Think about a time you received a personalized note from a company. I don't mean the printed notes in deliveries that say "thanks for purchasing", nor do I mean the automated "thanks for your feedback" messages when you fill out a survey, nor the happy birthday messages you may get from your dentist (although that's a nice touch).
When's the last time a human being reached out to you and crafted a message tailored to what you needed? This happens so infrequently that when it does, the message and the company that sent it stick firmly in mind.
My most recent personalized note was when a productivity app incorrectly logged an action I took. Within a day or so of emailing, not only did I get an email from a real person who said they fixed it, and provided tips on how to fix it myself in the future, but they noticed I was on the trial and asked how I was liking it and what I would change. I was blown away by this interaction, and since converted into a paying customer.
Personalized notes are not just a nice touch during support requests - they can be crucial for keeping disgruntled customers from churning to a competitor.
If you're an eCommerce company, you've noticed that sometimes things gets lost in the mail. Customers quickly become frustrated when an item promised to ship in five days has reached day ten stuck on "preparing your order" status.
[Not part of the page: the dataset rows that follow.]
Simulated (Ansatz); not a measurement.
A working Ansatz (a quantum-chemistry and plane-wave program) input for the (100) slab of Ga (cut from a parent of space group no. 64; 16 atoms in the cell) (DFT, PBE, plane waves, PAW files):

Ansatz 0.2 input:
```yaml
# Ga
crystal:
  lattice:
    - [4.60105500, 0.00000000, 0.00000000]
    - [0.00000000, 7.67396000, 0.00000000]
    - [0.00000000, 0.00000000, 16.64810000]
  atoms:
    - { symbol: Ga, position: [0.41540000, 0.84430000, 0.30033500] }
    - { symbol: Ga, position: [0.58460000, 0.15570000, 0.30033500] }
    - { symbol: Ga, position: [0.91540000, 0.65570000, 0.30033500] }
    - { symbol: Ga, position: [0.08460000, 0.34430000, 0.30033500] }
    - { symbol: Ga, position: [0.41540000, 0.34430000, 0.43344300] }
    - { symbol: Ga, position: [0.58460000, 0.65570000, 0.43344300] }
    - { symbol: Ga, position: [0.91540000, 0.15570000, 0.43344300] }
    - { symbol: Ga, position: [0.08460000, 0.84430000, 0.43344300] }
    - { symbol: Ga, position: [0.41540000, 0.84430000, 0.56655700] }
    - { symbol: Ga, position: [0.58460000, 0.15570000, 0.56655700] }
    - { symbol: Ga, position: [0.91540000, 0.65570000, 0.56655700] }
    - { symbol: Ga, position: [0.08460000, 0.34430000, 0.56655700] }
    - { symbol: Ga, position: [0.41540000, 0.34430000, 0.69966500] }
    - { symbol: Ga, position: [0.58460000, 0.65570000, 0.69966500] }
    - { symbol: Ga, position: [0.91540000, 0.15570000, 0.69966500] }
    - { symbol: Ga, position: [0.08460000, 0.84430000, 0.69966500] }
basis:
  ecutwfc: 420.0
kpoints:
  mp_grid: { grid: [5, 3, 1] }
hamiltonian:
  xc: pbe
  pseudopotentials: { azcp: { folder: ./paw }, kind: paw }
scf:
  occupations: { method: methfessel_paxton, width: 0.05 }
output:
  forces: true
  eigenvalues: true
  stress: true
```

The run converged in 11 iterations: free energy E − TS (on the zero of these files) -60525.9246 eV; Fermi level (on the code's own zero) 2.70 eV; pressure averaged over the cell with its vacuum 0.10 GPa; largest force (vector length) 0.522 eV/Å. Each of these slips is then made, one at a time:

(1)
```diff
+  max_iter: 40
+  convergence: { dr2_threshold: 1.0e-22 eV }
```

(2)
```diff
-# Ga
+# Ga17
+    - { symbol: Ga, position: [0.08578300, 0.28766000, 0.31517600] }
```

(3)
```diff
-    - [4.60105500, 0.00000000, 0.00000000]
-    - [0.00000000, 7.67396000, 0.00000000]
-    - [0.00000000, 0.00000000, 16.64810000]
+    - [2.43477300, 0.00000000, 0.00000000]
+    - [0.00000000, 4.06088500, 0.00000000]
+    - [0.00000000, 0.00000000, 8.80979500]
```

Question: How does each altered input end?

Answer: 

Not only may this customer have a bad taste from this interaction preventing their re-order in the future - they may cancel the current one, especially if the need was time-sensitive.
Now, imagine that after ten days, this customer receives a phone call from Tony, a representative of the company who says they noticed the stuck status, have looked into it, and have moved the package along its way. In both worlds - one where Tony called and one where he didn't - perhaps the package would have left on day ten regardless, but the brief call signals the customer's importance to the company and the company's awareness of the customer's issue. I guarantee the customer won't have had an experience like this with any other company, and despite the delay, is much more likely to stick around. You may even get this customer sharing their good experience with others.
But if you've got thousands, hundreds of thousands, or millions of customers, you may say this idea is simply not scalable. It would take a call center of employees to do this level of outreach for some larger companies.
The good news is, you don't have to message every single one.
Use CLV to provide an outreach threshold
Using customer lifetime value, you can draw the line wherever your resources allow.
In the above eCommerce example, maybe the customer is a small fish - a drop in the bucket of the monthly revenue. In this case, the eCommerce company can't justify spending the time to do this outreach. But if this customer is one of their top customers - let's say top 10% - and their eCommerce reports flags a high value customer at risk, it's a good idea for this company to reach out.
Take action
Do you know who your top customers are, and which ones are at risk of leaving (both of which you can learn from your customer lifetime value model)?
Good. Now sort those at risk of leaving top-to-bottom by customer lifetime value, and draw a reasonable limit in terms of how many you can reach out to per month based on your resources.
Divide this group into two. Reach out to customers in the first group only, at whatever pace your resourcing allows.
After you've reached out to those in the first group, you can perform a simple comparison. What's the new average churn risk for the group you reached out to versus the one you didn't? How did this impact the customer lifetime value? Does this justify the extra cost to perform this outreach?
I predict you'll be able to measure significant lift in returning customers in the group for which you performed outreach. After this test, you may find that it pays to add resourcing solely for outreach if the change in CLV outweighs the cost.
Don't stop here - how else can you personalize interactions with your top customers in a way that makes them think of you in a good light? No need to speculate, try something and gauge the results, and note the learnings along the way. Not only will you become more customer-centric, you'll become a learning organization with a foundational understanding of who your best customers are and how you can keep them around.